Fact #1: Jonathan Sanchez can be an incredibly frustrating pitcher to watch at times.
Fact #2: Jonathan Sanchez is an above-average starting pitcher in the National League.
These two facts are not irreconcilable. In last night’s game, Sanchez only lasted 4.2 innings against the Indians. In what can be best described as a typical Jonathan Sanchez start, Sanchez issued six walks, but he also recorded six strikeouts. He looked quite sharp in the 2nd and 3rd innings. His fastball command was erratic at times — according to Brooks Baseball, his strike percentage on his fastball was just 57.14% (32/56). Sanchez’s problem throwing the heater for strikes forced him out of the game by the top of the 5th. The Giants called in Santiago Casilla to get out of the 5th and from then on it was a bullpen game. The Giants’ pen gets major props for throwing 4.1 innings of scoreless baseball.
Giants’ beat reporter, Andrew Baggarly, tweeted the following when Sanchez was pulled:
And he quotes Bochy post-game:
There’s no doubt that the Giants are frustrated with Sanchez, but as Otis points out in his excellent ‘Jonathan Sanchez Amnesia‘ post, Sanchez is essentially the same guy he’s always been; high strikeouts, lots of walks, couched by the occasional ‘inconsistent’ start. In other words: Sanchez is who we thought he was, a frustrating, if not extremely talent (and remember, above-average) starting pitcher in the NL. The popular theory goes that the bullpen gets drained in Sanchez starts. His high walk totals often push him out of the game by the 5th inning and, as a result, the ‘pen is called in to clean up the mess.

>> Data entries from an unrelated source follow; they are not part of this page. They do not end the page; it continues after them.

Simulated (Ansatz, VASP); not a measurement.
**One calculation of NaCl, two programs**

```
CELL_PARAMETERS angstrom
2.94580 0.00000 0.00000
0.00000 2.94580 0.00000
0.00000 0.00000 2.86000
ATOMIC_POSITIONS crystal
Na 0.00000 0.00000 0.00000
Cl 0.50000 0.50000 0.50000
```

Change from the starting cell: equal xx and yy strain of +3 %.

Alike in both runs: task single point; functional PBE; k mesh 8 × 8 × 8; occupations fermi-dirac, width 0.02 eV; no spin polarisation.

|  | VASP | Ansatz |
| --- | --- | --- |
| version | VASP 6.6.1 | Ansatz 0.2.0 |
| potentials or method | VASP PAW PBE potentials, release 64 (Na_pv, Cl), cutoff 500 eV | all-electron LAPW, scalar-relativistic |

Thus, the theory continues, it’s either time to A) trade Sanchez for something (insert mythical above-average position player, here), or B) remove him from the rotation in favor of another starter. I won’t address point A right now since flogging trade scenarios to death is the last thing I want to do on this blog, but option B) seems to gain steam with every start that Sanchez departs before the 5th. The ideal candidate to replace Sanchez is Barry Zito. Zito has been rehabbing in Fresno for what seems like a million years and all signs point to his return on June 28th when the Giants play a doubleheader against the Chicago Cubs. The speculation is that Sanchez will get at least one more start before the Giants move him to the bullpen for a timeout. I don’t think the Giants will keep Sanchez in the bullpen indefinitely, but if they are considering Zito as a suitable replacement for Sanchez, well, I’m not sure what to say.
I decided to plot a frequency graph of Zito and Sanchez for games they’ve started. For Zito, all data is from time as a Giant (2007-2011) and for Sanchez, all the data is from when the Giants made him a starter in 2008. The frequency graph is based on innings pitched in games both pitchers have started. I excluded any relief appearances in the data-set.
And a data table for the same time period
Barry Zito IP H/9 SO/9 BB/9 ERA+ GS IP/GS 781 8.6 6.5 4.1 95 134 5.8 Jonathan Sanchez IP H/9 SO/9 BB/9 ERA+ GS IP/GS 600 7.4 9.4 4.7 103 107 5.6
Neither Barry Zito or Sanchez are pitchers that go deep into games. The frequency graph puts them both in the neighborhood of 5 innings per game started. Though, Zito has tended to go slightly longer into games, but that could be some managerial bias coming into play. After all, Zito is earning a huge paycheck and he doesn’t have the ‘headcase’ label that Sanchez has. Bruce Bochy will most likely give Zito more rope than Jonathan Sanchez and that could be showing up in our numbers. By a straight average, Zito has pitched 5.8 innings per start during his tenure with the Giants. Sanchez has pitched 5.6 innings per start since he became a full-time starter in 2008. If the Giants seek to rest their bullpen, replacing Sanchez with Zito looks to be a very, very minimal upgrade. So minimal that I would consider it not worth pursuing when considering other factors such as pitcher skill.
Pitching deep into games, which often is a byproduct of a successful start, isn’t the only factor we should judge a pitcher on. Sanchez beats Zito in hits-per-nine and strikeouts-per-nine. Batters generally have a very hard time making contact and putting the ball in play against the Sanchez. Zito’s walks-per-nine (4.1) is lower than Sanchez’s (4.7) but neither can be considered a strike-thrower that pounds the zone. When Zito pitches he nibbles, nibbles, nibbles. When Sanchez pitches he doesn’t know where the ball is going. Different approaches, very similar results. By adjusted ERA (ERA+), Sanchez has performed 8% better than Zito as a starter.
If the Giants want to save their bullpen, they should not look towards Zito. Sanchez will continue to throw games where he’s frustrating as hell to watch. But he’s also the better pitcher. And no matter how frustrating he looks, the Giants need their best team on the field to try and win ballgames. I would make the argument that with the Giants’ strength in the bullpen, it’s not necessarily a bad idea to lean on the ‘pen. It’s a major asset for the team, might as well use it. If the Giants seek to rest their bullpen by replacing Sanchez with Zito, they are shooting themselves in the foot. It just doesn’t show up in the numbers.
Well, that solves that. Seems like the Giants are gaming the DL, again. It’s not been uncommon in the past for the Giant to use the DL to delay players or to try and hide a player. They’ve been doing the same thing with Zito this year.